We are trying to educate people with that. All councils in London at least, and I’m sure beyond, are very aware that that is an approach we have to take so that people understand what action they can take locally.
Q207 Dr Matthew Offord: Let me press you on that. Having been a local councillor myself, I produced wonderful reports and strategies and policy documents. No one ever read them. The point is—
Clive Lewis: Outrageous.
Dr Matthew Offord: I have got over that. What I am trying to pin you down more on is you say you are working with residents. Can you give me some examples of what you are actually doing?
Councillor Costigan: Sure. Even in putting together our strategy on what we want to do, we first of all consulted on it. We got lots of responses from residents and from campaign groups locally on what they wanted to see in there and what action we needed to take. We then put together a next iteration of what that strategy would look like, which included comments from many of those local groups and national groups as well, like Mums for Lungs, for example. They came in with other ideas to try to hold us to account and make sure we were doing the maximum we possibly could to deliver for local residents.
We do work very closely with residents and, as I say, I have noticed, increasingly so, people are getting involved in the discussion and are very keen to see the council working and work in collaboration with local people. We have car-free day, for example, in September and we have a lot of local interest from residents’ groups in running play streets on car-free day. You close off your local street. We are doing it a bit along the lines of the Coronation and the street parties for that. People can close off the streets and it can just be a wonderful place of play for children. That is an air quality initiative and we have found that those are the things that local residents are interested in and keen to be involved in. It also builds up that sense of community in an area.
Q208 Dr Matthew Offord: Councillor Rodwell, do you have anything to add from your area or, indeed, the LGA?

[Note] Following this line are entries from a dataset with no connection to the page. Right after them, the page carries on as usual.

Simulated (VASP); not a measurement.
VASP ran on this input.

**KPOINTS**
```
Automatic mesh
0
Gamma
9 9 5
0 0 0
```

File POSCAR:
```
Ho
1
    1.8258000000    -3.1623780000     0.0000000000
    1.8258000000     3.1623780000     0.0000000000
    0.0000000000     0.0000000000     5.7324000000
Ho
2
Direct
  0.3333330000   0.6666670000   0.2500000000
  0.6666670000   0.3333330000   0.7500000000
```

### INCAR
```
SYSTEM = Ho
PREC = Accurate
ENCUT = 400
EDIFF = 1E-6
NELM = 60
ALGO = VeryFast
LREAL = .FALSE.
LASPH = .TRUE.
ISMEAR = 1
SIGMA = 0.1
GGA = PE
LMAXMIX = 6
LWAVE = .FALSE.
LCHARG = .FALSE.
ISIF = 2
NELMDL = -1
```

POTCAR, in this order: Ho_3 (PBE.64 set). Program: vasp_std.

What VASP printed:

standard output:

Councillor Rodwell: Yes. From what I know of the local government family, we all do similar things. I was sitting here thinking, yes, we have done this stuff, the streets, the school streets. It all starts a conversation. I did say earlier about the 62 schools. I have met with all the school councils and they are more ferocious than I ever see in Westminster, I can assure you. They are very keen about the green agenda, more than I ever realised. It has invoked peer power. When you ask what we have done, yes, we have done a bit. As local authorities, you are right, most of the reports never get read, but it is not about reports being read. It is about the conversation that is on the ground. In our schools the conversation is on this subject matter.
What I can say to you is that we will not be forgiven by these future generations if we do not do what we are being tasked to do now. They understand the consequences and responsibilities of it. I am proud that in my own area I have litter clubs. These are children going out and collecting litter. We do it, of course, as a statutory service, but they have pride in their community. This is all interlinked. How do we keep building on this emphasis that we are all on the one planet? How do we do that and make sure that we all have a future together in a way that is green and sustainable while making sure that business flourishes as well? It is a tricky one but I do believe that the community is certainly leading this and our job is to help to facilitate that ambition.
Q209 Dr Matthew Offord: Councillor Schwier, where would you say you do things differently in the rural local authority of Essex?
Councillor Schwier: In Essex, we have an open consultation every year with all our residents. We know that correspondingly in the last four years the environment, air quality and everything to do with the environment and climate is incredibly important to them. It rates in the top four constantly. It has gone down a touch this last year from the previous years, but not significantly. We know what the general public think and want. We do produce a report annually, a carbon report, “You Said, We Did”, and it does get quite well read, which is good.
Dr Matthew Offord: I did not say yours wasn’t, I said mine weren’t.
Councillor Schwier: I agree with the comment. It is about the consultation and making that awareness as well. I think that is terribly important. Air quality is important to us every day, every breath we take, so I can only concur with all the comments from this afternoon.
Q210 Dr Matthew Offord: Playing devil’s advocate, as my colleague has as well, some people may say this is not only an important issue but you are speaking to very small audiences, so do we not need a national approach to air pollution, something that the Government should do? What would be your response to that?
Councillor Schwier: I think that it would be a good idea if the Government were to undertake that. The one important thing is that everyone is going to have a different idea of air pollution and what it is. To be able to tell the story of air pollution and help people understand what the Government are trying to achieve, either at the national level or even at local authority level, would be significant progress and would help enormously.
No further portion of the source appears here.